Issue 3: I'm kinda bad at determining how much light a plant will need. Right now, I have all of them sitting along the windowsill of a west facing window, so they would be getting lots of afternoon sun if they stay there (the picture above was taken at 7am). The rest of my apartment really doesn't get a whole lot of sun at all. The only other windowsills in the apartment sit directly above heating/ac units so I'm hesitant to put them in the path of near constant cold or hot blowing air. Or maybe hot blowing air would be a good thing? Will they be ok getting half a day of direct sun? I could potentially build a shelf on the opposite wall of where they sit now so that they get more indirect, rather than direct light.

Issue 4: I'm now in the process of trying to identify what is what, which will certainly help with figuring out light and potting requirements. All I know so far is that the third from right is a moon cactus, that it's grafted, and that it will probably only last a couple of years. I can provide better pictures later on today, but until then, can anyone help me with identifying these?
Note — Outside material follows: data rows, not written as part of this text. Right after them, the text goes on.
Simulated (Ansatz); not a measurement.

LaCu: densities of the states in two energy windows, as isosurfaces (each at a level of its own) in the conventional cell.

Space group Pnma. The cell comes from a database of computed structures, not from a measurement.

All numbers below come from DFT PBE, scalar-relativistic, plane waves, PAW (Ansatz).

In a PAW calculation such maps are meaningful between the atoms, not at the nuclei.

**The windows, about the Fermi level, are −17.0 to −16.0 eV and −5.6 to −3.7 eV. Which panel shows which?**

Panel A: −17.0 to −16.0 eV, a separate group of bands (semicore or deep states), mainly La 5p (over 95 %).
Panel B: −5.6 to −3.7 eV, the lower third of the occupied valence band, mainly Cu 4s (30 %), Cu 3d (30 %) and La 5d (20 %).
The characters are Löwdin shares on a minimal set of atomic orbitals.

Issue 5: Does anyone have recommendations for good cactus soil, fertilizer, and pots? Bonus points for Amazon links.

Issue 6: I like to name my plants. Name suggestions are welcome and encouraged.
posted by Gonestarfishing to Home & Garden (7 answers total) 6 users marked this as a favorite
Issue 6: If it were up to me, I'd pick five poetic, highly literary names, and Spike.
posted by Holy Zarquon's Singing Fish at 9:05 AM on October 2, 2012 [4 favorites]

You know tons more than I ever did about plants. I merrily repotted and neglected succulents for years (mostly aloe vera). Other than murdering a few while trying to transport them cross country, they thrived in spite of my black thumb (one came back after hubby lopped it in half with a lawnmower, others came back after being transferred to a nicotine-poisoned patch of ground, turning brown and appearing to be dead for a time). They are fairly hardy, so you aren't at very high risk of killing them, though I have heard from two sources that excess cold can kill them. So keep them away from the air conditioner.

Also, you probably don't need to worry too much about optimization of soil, etc. I had a warm, sunny window one year and had to give away dozens of plants. It was like a succulent explosion happened on my window sill. In the wild, they developed in very harsh environments. Devoted, loving care of such plants doesn't typically result in simply a beautiful, healthy, thriving plant. It results in needing to beg, borrow and steal repotting resources and asking friends to join you in a repotting party. (They are kind of like tribbles.)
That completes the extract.